The green and red hot sauces served with the chips at Ninfa's have radically different heat levels. The red is hot, while the green is mild and creamy. "Ninfa's was the first place I ever saw both red and green hot sauces," Houston food lover Jay Francis remembers. "Pretty soon after that, Molina's and other places were offering a variety of table sauces, too. But it was Ninfa's that really got the salsa thing started." The original Ninfa's is also largely responsible for the fajita craze that swept the country late in the last century.
A press release distributed to newspapers a few months ago states, "It is a fact that a true legend of the food business, Mama Ninfa Laurenzo of Houston, Texas, originated the first fajita in the United States in 1973."
The year 1973 was a remarkable one in the Mexican restaurant business; it could be called the year that the paradigm shifted. It was the year the term "Tex-Mex," as a food description, first appeared in print, according to the Oxford English Dictionary.
The Cuisines of Mexico, by Diana Kennedy, was published in 1972; by 1973 it was a national sensation. For the first time ever, an author clearly spelled out the difference between real Mexican food and Americanized Mexican cuisine to stateside diners. Kennedy berated the "mixed plates" that pass for Mexican food in this country and challenged readers to raise their standards. It was no coincidence that Kennedy's cookbook, Mama Ninfa's restaurant and the term "Tex-Mex" all entered the American food scene at the same time.
The term "Tex-Mex" was first coined as the nickname of the Texas Mexican Railway, which was chartered in 1875. The Tex-Mex railroad was built by English engineers and Mexican laborers. They communicated with each other in a half-English, half-Spanish patois that came to be called Tex-Mex Spanish.

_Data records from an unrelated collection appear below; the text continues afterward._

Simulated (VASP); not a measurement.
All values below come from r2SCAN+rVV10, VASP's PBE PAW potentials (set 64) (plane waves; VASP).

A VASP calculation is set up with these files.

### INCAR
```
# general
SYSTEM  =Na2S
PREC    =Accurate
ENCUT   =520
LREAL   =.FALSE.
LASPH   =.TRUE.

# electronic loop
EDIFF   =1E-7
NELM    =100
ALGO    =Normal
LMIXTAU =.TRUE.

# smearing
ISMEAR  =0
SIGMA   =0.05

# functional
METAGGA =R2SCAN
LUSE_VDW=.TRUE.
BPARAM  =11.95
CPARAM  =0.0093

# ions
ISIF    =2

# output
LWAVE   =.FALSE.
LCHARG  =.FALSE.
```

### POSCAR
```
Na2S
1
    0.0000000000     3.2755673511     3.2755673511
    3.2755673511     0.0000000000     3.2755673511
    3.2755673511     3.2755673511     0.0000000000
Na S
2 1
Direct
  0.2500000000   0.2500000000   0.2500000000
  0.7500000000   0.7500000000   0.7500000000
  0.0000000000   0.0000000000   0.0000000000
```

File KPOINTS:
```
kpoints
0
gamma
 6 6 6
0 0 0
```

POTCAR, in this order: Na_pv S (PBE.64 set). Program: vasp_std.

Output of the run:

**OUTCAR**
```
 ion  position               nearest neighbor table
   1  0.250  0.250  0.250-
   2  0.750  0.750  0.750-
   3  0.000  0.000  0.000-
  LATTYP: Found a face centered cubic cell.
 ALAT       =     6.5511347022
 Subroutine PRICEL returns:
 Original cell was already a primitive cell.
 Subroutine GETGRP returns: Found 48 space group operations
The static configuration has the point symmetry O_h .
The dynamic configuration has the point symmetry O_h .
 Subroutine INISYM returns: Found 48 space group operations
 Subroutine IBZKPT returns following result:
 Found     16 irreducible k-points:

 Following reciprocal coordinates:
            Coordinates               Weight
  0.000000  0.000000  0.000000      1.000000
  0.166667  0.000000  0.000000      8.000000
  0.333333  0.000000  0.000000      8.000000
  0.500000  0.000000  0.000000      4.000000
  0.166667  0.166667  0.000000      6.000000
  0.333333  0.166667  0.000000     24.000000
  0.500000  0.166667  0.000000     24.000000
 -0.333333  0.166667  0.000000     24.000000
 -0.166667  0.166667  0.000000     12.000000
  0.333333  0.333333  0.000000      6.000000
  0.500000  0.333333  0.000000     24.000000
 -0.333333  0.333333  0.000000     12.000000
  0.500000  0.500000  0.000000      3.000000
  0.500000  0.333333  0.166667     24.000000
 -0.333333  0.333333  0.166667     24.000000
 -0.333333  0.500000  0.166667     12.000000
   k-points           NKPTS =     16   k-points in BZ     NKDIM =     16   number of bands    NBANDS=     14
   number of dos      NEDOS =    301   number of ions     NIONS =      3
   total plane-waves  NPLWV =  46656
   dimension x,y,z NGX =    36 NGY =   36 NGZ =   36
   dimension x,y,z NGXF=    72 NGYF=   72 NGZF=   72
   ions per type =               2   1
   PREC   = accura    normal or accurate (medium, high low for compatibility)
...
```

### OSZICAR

The modern definition of Tex-Mex, according to the OED, is "designating the Texan version of something Mexican." The dictionary cites usage of Tex-Mex Spanish as early as 1941. The OED also notes that the first use of the term in relation to food occurred in 1973 in this quote from the Mexico City News, an English-language newspaper for American tourists and expatriates: "It is a mistake to come to Mexico and not try the local cuisine; it is not the Tex-Mex cooking one is used to in the United States."
Americanized Mexican food has long been reviled in Mexico City. In the Diccionario de Mejicanismos, first published in the Mexican capital in 1958, the Texas dish chili con carne is defined as (roughly translated) "a detestable food passing itself off as Mexican in the United States." The English-born Diana Kennedy moved to Mexico City to be with her husband, the late Paul Kennedy, a New York Times correspondent. Her culinary point of view reflected the Mexican capital's anti-American bias.
Disdain from rich Mexicans never bothered Texans much. After all, the members of the Europeanized elite in Mexico City also turned up their noses at native Indian foods, such as chili peppers, corn and squash, and the rustic vaquero cooking of the northern ranch lands. These sophisticates of Spanish descent believed that only such elaborate dishes as chiles en nogada (chilies in walnut sauce), huachinango a la veracruzana (red snapper in a tomato, olive and caper sauce) and mole poblano (chili, chocolate, sesame and raisin sauce) represented the true mestizo spirit of Mexican cuisine.
The Cuisines of Mexico was a breakthrough cookbook, one that could have been written only by a non-Mexican. It unified Mexican cooking by transcending the nation's class divisions and treating the food of the poor with the same respect as the food of the upper classes.
Thanks in large part to the influence of Kennedy's friends at The New York Times, particularly the late food editor Craig Claiborne, The Cuisines of Mexico became the definitive book on Mexican cooking. Its sermons on the inferiority of this country's Mexican food were accepted as gospel by food-savvy Americans who soon started using the derogatory term Tex-Mex to describe it.
To some extent, the Tex-Mex coinage was unfairly arbitrary. Italian-American cooking of that era wasn't authentic, and Chinese-American cooking wasn't either. But nobody coined any new names for these cuisines. The effect that her prejudices were having on Mexican-Americans never occurred to Diana Kennedy. She had never lived in the United States, and didn't know anything about the League of United Latin American Citizens, La Raza Unida or the problems of Mexican-Americans. Fair or not, Kennedy's criticisms triggered a culinary paradigm shift.
The theory of paradigm shifts was first set forth in Thomas S. Kuhn's book The Structure of Scientific Revolutions. Kuhn says that revolutionary changes in our point of view are not gradual, but occur in sudden, dramatic shifts. When a new theory (like the idea that the earth is a globe) comes along that better explains the existing data, the old paradigm (the earth is flat) is suddenly abandoned. In 1973 Diana Kennedy turned old-fashioned Tex-Mex into the flat-earth theory.